Roy’s guys are slow at publishing things, I wonder if they have updated since then.
Looking at the commit log:
Looks like they are addressing what I mentioned earlier.
Roy’s guys are slow at publishing things, I wonder if they have updated since then.
Looking at the commit log:
Looks like they are addressing what I mentioned earlier.
The current version in the dhcpcd github site is still 10.2.2, which we have in CU193 Testing as mentioned in my last post so, no they have not updated yet.
There have been 4 more commits since version 10.2.2 was released on Feb 25th 2025.
I guess we are in the “yay we released it ! but its somewhat broke stage”.
No. Where did you get that impression?
It’s a dedicated mini PC and while it does have Intel NICs, they are built-in so I can’t remove them. As far as I recall it has never had another OS installed. I purchased it without an OS and it’s only ever had IPFire on it.
I’m just trying to rule out something that may be going on, but I think the Intel drivers need to be gone through. Problem is these drivers are not specific to IPFire, because everything Linux and BSD build off the same driver source code and other router OS (Like PFsense, OPNsense, OpenWRt and even OEMs if they use the hardware) will be affected. I am wondering if other people discovered this on other platforms. If so, then it has to be a driver.
@dr_techno Thank you for the suggestion, but I’m not sure what to make of it.
IPFire is using intel kernel drivers (“igb” for my NICs). Even if there had previously been a different OS installed, any drivers that OS used should have no relevance now.
If there was a more general problem with the open source intel kernel drivers I would expect it to have been noticed and fixed by now.

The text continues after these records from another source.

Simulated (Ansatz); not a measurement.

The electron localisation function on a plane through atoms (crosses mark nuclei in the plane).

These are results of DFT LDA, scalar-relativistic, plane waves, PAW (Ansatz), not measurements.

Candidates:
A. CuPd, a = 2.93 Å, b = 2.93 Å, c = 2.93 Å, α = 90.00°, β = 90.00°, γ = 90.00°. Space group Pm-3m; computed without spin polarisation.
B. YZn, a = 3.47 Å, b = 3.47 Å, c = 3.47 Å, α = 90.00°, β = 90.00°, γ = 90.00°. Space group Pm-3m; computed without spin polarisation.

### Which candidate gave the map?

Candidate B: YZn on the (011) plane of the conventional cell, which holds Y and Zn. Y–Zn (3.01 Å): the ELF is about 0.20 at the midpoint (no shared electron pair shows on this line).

If anything the first of the two problems I have seems to be related to the Bridge connection from IPFire to my ISP. I’d like to understand how IPFire detects a RED DHCP-based connection dropping out.
Well its the same as DHCP client on most Linux os. So if that was broke it would be broken everywhere which it isn’t. However, I’m not ruling out corrupted firmware since port control for DHCP is handed off to firmware that holds the listening port open and it may not flag the -5 error (bad checksum) when the driver is started.
Without hearing the unconfirmed rumor that windows is flashing an area of intel nics, the process of elimination has already determined that the card needs to be replaced or its firmware needs to be re-flashed. Since I’m assuming this is built onto a board, you need to get the proper flash utility from Intel for that and flash it.
For a blind test, take a usb ethernet adapter and plug it in. If the problem goes away you know its a firmware issue.